Two individuals on Twitter, who report competing as football players at Redlands, had troubling claims in light of this incident. Noah Rajaa described his experience under Maynard as “terrible,” making no specific accusation of racism. Another alumnus, citing his experience as a student athlete in 2017, said that Maynard required him to take a drug test for missing a workout because of the death of his uncle, suggesting that white athletes did not face the same scrutiny.
Yet, the testimonies were not one-sided. Coming to his defense, Tam Berhe, an African-American attorney who reported playing under Maynard from 2006-2010, described him as always being an ally. According to Berhe, Maynard helped advance diversity on the team.
Student athlete Devin Escobedo ‘23 called Maynard a mentor of “integrity, humility, and respect,” saying that nothing could negate the positive impact he’s had on students.
A counterpetition, started by someone listed only as ‘Esteban V,’ has surpassed the current count of the original. As of Wednesday afternoon, both are approaching 1,400 signatures.
The Bulldog reached out to Coach Maynard about the original intent of his Tweet but he has not yet responded.
USA Today reported that Maynard apologized on Twitter last Wednesday, though his statements can no longer be located.
“Let me apologize for an unintentional reply I made (in error) to a friend who messaged to tell me to be careful, stay inside and defend my property. Those who know me know that I believe in Criminal Justice Reform and that all men are created in that awesome likeness of God,’’ Maynard said.
The controversy is being investigated by the University, which has placed him on administrative leave. Jeff Martinez, the Director of Athletics, addressed the Tweet on Saturday, June 6, labeling it as contrary to the values of the U of R.
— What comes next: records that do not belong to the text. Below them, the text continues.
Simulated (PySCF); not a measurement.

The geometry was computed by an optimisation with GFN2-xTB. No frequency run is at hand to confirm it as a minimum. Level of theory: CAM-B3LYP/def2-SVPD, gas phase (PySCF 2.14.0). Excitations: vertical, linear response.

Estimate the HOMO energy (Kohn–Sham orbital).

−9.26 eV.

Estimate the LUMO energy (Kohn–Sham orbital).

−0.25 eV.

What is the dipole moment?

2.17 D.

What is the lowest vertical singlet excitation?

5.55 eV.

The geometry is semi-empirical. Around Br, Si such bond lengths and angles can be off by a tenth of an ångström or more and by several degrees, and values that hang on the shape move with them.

“We must be unified in our commitment to the work that makes change happen. Work that makes our world better, richer, wiser, and just. It is our shared responsibility as coaches, staff, and student-athletes to listen to each other, to be heard by all, and to make a difference for the greater good,” Martinez said.
Christopher Jones Jr., the recently-hired Senior Diversity and Inclusion Officer, agreed to conduct a formal review of Maynard’s statements. The result of that inquiry will influence whether or not Maynard has a role in the future of Bulldog athletics.